(SUMMARY OF JOHN’S AUGUST 30, 2023, WEBINAR – “HIGHER FOR LONGER.”)
September 1, 2023
Hello everyone,
Webinar Title: Higher for Longer
John believes there is an upside move coming as there is big money on the sidelines waiting to buy the next dip.
September 12-14th Summit – highly educational, prizes, please join us.
San Diego September 6 Luncheon – Join John and other concierge members at a waterfront restaurant.
Trade Alert Performance: -4.70% for August. Stopped out of long position in TLT before sell-off down to 92. Now have a cushion of cash.
92.45% trailing one-year return.
48.15% average annualized return.
No Positions – 100% cash.
Method to My Madness
John is looking for TLT to get down to around 92 where he will issue LEAPS.
He has ignored all the hype about sells on Tesla.
Funds have shown record underperformance this year.
The next big dip is the one you buy, with $5.6 trillion in cash sitting on the sidelines.
John argues that stocks could rally for 6-9 months after that. Looking for a hot economy for 2024.

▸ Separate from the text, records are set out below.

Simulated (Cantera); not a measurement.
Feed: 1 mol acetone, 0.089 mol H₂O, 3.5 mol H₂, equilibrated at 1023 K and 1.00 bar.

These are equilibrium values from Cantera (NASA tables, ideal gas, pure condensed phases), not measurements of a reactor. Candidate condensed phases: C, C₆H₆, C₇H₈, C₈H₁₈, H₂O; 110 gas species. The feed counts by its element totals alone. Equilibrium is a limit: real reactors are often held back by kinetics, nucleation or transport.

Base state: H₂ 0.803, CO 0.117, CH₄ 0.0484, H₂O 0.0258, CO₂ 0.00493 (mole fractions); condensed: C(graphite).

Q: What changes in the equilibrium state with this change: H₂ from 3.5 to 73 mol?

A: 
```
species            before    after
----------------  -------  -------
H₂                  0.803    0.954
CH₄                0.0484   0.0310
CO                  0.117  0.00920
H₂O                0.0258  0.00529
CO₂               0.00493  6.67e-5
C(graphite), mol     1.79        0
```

Tech is completing a sideways “time” correction and will lead the next leg of the bull market, now 10 months old.
Bonds may have bottomed – buy LEAPS on the next dip.
Precious metals and commodities should be at the top of any “buy” list to cash in on an economic recovery.
Housing is starting a comeback, 20% of the U.S. economy.
Oil is getting ready for an upside breakout to $100/barrel.
Patience is a virtue – let the market come to you.
Global Economy
Powell says it’s “higher for longer.”
August Non-Farm Payroll is expected to come in at a weak 175,000.
September 10 – Inflation Read – if we get a rise in inflation, we could get a sell-off. May be a good entry point.
Industrial production rises – 1.0% in July, the second best read since January.
Chinese profits continue to slump – down 6.7% YOY in July. Youth unemployment exceeds 20%.
Strikes threatening Detroit, as the United Auto Workers call for a vote, demanding a 40% wage increase over four years.
Market Timing Index – chopping around 50. Do nothing territory.
Possibility of black swan in September/October.
Stocks
Weekly Jobless Claims down 10K - strong economy.
On John’s travels, he noted that a large proportion of London’s cabs have gone electric.
John is in cash – no trades. Waiting for the next big dip.
Waiting for the Fed to make its move. Will rates be Up, Down, or Paused?
Berkshire Hathaway (BRKB) posts record profit – with profits up 38%.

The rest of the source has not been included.